Gurugram, India, Apr 09: Shunya Labs has launched a unified voice platform designed to enable large-scale content localisation for the entertainment industry. Built on the company’s voice AI models, the platform supports dubbing, translation, subtitling, voice cloning, and lip sync across multiple languages. This allows content to be adapted for diverse audiences within a single ecosystem, at studio-grade quality and scale.
Designed for global content workflows, the platform enables translation across formats, including text-to-text and speech-to-text. It supports a wide range of languages and dialects, along with code-switched speech patterns, allowing content to be adapted in ways that reflect how language is actually used across regions.
For Shunya Labs, the development of this platform addresses a fundamental challenge in media distribution. Content localisation often requires separate processes for translation, dubbing, and post-production, with each stage handled by different tools or vendors. This fragmentation limits both speed and scale. By bringing these capabilities together into a single platform, Shunya Labs enables content to be recreated across languages without relying on multiple tools or vendors.
The platform supports content transformation at multiple levels, from language conversion to voice and character consistency. It enables creators to generate dubbed audio that preserves tone, emotion, and speaker identity, with phoneme-level lip synchronisation to align speech with on-screen performance. Low-shot voice cloning allows studio-quality voice models to be built from limited audio samples, maintaining accent and identity across languages.
Ritu Mehrotra, Co-Founder and CEO of Shunya Labs, said, “Localising content at scale is not just about translating words. It requires preserving how something is said, not just what is said. Our focus has been on building a system that can recreate content across languages while maintaining tone, emotion, and identity, so that it remains authentic for different audiences.”
Beyond localisation, the platform supports the creation and reuse of voices through configurable voice models. Users can design voices with specific attributes such as tone, age, accent, and style, and maintain character consistency across projects, episodes, and languages. It also supports script-to-audio generation, allowing content to move directly from script to final audio without traditional recording workflows, with emotion tagging for expressive and high-fidelity output.
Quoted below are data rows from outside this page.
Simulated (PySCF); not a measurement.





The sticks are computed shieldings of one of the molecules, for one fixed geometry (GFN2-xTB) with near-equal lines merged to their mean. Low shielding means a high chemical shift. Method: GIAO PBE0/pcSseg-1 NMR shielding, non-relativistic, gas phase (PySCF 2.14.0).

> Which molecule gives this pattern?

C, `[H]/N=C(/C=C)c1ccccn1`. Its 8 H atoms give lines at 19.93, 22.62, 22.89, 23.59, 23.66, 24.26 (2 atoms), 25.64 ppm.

The platform also incorporates a content intelligence layer that enables scene segmentation, emotion arc detection, and narrative structuring. It supports the generation of highlights, trailers, and chaptered indexes, allowing content to be repurposed and monetised more effectively. In addition, it includes features for compliance and discoverability, such as ad suitability checks, compliance tagging, multilingual metadata generation, and the ability to search within video and audio content across languages.